The purpose of this is to hone your content so that it speaks to the person who matters in your marketing effort. If you were selling printers, for example, this persona might reflect the characteristics of a purchasing manager in a company of a certain size and so on. If you were selling to expectant mothers, the persona would, naturally, be completely different.

As a content marketer you should focus on identifying the following about your ideal customer when creating a customer persona:

  • Priorities. What are the problems and issues that this individual dedicates time, money and energy to solve?
  • Success Indicators. What does this person consider to be a measure of success: growing revenue, increasing sign-ups, getting conversions, and so on.
  • Barriers to Adoption. What are the perceived factors that cause them to question whether they can achieve success with the proposed solution (prior poor experience, competing interests, for example)?
  •  Purchase Process. How does this person go about deciding to purchase a particular solution that overcomes their barriers to success?
  • Decision-making criteria. What criteria does the person assess in evaluating competing solutions?

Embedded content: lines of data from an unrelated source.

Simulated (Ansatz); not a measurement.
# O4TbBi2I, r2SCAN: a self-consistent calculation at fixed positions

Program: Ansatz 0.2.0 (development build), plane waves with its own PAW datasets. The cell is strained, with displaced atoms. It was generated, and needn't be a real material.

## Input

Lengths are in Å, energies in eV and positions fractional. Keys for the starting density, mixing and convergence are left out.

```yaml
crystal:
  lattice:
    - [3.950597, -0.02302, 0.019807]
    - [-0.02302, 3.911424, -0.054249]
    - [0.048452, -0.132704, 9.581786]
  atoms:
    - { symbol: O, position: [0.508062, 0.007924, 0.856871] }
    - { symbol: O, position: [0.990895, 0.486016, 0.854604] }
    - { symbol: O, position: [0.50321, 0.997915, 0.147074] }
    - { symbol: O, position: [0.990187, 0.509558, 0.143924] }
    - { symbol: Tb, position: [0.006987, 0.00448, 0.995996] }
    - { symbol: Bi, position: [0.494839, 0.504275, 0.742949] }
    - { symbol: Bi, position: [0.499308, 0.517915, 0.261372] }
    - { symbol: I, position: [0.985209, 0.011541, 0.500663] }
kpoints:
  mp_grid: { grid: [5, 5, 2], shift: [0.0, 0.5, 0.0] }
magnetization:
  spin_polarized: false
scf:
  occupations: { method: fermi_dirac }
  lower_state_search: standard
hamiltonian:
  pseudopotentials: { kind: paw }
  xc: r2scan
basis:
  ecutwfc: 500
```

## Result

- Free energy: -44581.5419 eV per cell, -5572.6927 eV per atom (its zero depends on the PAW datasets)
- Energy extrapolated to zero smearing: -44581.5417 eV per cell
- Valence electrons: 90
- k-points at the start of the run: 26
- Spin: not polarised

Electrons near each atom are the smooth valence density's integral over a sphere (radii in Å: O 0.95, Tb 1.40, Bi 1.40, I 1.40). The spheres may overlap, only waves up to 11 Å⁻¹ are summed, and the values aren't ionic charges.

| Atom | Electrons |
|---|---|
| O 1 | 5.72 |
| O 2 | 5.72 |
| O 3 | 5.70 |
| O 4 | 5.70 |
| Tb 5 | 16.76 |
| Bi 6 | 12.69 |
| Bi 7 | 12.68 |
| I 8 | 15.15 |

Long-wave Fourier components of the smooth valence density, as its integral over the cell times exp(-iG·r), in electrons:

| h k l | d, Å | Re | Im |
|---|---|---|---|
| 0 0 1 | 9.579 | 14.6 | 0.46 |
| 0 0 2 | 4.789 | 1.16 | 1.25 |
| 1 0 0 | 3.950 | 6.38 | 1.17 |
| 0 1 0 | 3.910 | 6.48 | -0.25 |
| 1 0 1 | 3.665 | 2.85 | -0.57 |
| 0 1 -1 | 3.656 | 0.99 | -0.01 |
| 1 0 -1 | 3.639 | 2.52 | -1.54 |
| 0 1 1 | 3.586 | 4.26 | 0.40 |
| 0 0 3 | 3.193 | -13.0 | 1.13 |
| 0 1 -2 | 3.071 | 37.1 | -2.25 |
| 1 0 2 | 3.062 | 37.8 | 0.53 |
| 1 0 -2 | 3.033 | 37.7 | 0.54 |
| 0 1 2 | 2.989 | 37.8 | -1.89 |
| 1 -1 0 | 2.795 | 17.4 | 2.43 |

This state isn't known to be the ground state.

The important point to remember is that the better you understand your desired customers the better you will be able to help them on their buyer journey starting as a prospect and leading to a sale. Customers want a better experience when making a purchase and content marketing can help you do this. You must, however, always keep your buyer persona in mind and understand the stage of the buyer journey they are at (aware, considering, deciding) and produce content for each phase of that journey.

Creating a content strategy

The content you create will depend on your business objectives and the needs of your customers. Every content marketing plan, therefore, is individual but it fundamentally relies on knowing your customer who is the audience for your content. Every piece of content depends on its intended audience (a children’s book and an executive summary, for example) and this must be the starting point for deciding what content to produce. While you can’t duplicate someone else’s content strategy you can learn from the way that other companies have engaged their customers.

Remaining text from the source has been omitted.